Application Skeleton: Generating Synthetic Applications for Infrastructure Research

Summary

Application Skeleton is a simple and powerful tool to build simplified synthetic science and engineering applications (for example, modeling and simulation, data analysis) with runtime and I/O close to that of the real applications. It is intended for applied computer scientists who need to use science and engineering applications to verify the effectiveness of new systems designed to efficiently run such applications, so that they can bypass obstacles that they often encounter when accessing and building real science and engineering applications. Using the applications generated by Application Skeleton guarantees that the CS systems' effectiveness on synthetic applications will apply to the real applications.

Application Skeleton can generate bag-of-task, (iterative) map-reduce, and (iterative) multistage workflow applications. These applications are represented as a set of tasks, a set of input files, and a set of dependencies. These applications can be generally considered many-task applications, and once created, can be run on single-core, single-node, multi-core, or multi-node (distributed or parallel) computers, depending on what workflow system is used to run them. The generated applications are compatible with workflow system such as Swift (Zhao et al. 2007, Wilde et al. (2009), Wilde et al. (2011)) and Pegasus (Ewa Deelman et al. 2004, E. Deelman et al. (2005)), as well as the ubiquitous UNIX shell. The application can also be created as a generic JSON object that can be used by other systems such as the AIMES (Turilli et al. 2015) middleware.

References

Deelman, E., G. Singh, M.-H. Su, J. Blythe, Y. Gil, C. Kesselman, G. Mehta, et al. 2005. “Pegasus: A Framework for Mapping Complex Scientific Workflows onto Distributed Systems.” Scientific Programming Journal 13 (3): 219–37. doi:10.1155/2005/128026.

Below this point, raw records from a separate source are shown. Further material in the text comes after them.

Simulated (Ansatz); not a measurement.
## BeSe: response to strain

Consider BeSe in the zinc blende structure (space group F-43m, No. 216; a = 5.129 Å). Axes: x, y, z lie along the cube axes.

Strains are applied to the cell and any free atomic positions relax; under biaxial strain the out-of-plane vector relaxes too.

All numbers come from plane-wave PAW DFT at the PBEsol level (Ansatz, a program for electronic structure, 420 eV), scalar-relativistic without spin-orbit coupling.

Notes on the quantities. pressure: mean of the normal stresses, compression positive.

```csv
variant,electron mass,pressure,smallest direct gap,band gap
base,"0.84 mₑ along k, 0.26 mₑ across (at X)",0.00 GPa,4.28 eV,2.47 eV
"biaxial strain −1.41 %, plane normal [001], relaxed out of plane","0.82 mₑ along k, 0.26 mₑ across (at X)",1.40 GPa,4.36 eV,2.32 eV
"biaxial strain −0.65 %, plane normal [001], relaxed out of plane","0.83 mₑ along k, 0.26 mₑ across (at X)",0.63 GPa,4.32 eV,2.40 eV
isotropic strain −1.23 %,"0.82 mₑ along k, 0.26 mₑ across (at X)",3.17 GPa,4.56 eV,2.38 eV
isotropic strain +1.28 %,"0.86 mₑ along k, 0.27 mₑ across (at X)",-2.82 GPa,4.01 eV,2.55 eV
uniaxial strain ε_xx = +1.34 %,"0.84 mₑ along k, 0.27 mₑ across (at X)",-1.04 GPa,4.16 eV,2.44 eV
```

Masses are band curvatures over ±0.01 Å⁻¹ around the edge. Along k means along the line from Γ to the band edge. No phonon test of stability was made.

Deelman, Ewa, James Blythe, Yolanda Gil, Carl Kesselman, Gaurang Mehta, Sonal Patil, Mei-Hui Su, Karan Vahi, and Miron Livny. 2004. “Pegasus: Mapping Scientific Workflows onto the Grid.” In Grid Computing, edited by Marios D. Dikaiakos, 3165:131–40. Lect. Notes in Comp. Sci. Springer. doi:10.1007/978-3-540-28642-4_2.

Turilli, Matteo, Zhao Zhang, Andre Merzky, Michael Wilde, Jon Weissman, Daniel S Katz, Shantenu Jha, and others. 2015. “Integrating Abstractions to Enhance the Execution of Distributed Applications.” arXiv Preprint arXiv:1504.04720.

Wilde, Michael, Ian Foster, Kamil Iskra, Pete Beckman, Zhao Zhang, Allan Espinosa, Mihael Hategan, Ben Clifford, and Ioan Raicu. 2009. “Parallel Scripting for Applications at the Petascale and Beyond.” Computer 42. IEEE Computer Society: 50–60. doi:10.1109/MC.2009.365.

Wilde, Michael, Mihael Hategan, Justin M. Wozniak, Ben Clifford, Daniel S. Katz, and Ian Foster. 2011. “Swift: A Language for Distributed Parallel Scripting.” Par. Comp., September, 633–52. doi:10.1016/j.parco.2011.05.005.

Zhao, Yong, Mihael Hategan, Ben Clifford, Ian Foster, Gregor Von Laszewski, Veronika Nefedova, Ioan Raicu, Tiberiu Stef-Praun, and Michael Wilde. 2007. “Swift: Fast, Reliable, Loosely Coupled Parallel Computation.” In IEEE Congress on Services, 199–206. IEEE. doi:10.1109/SERVICES.2007.63.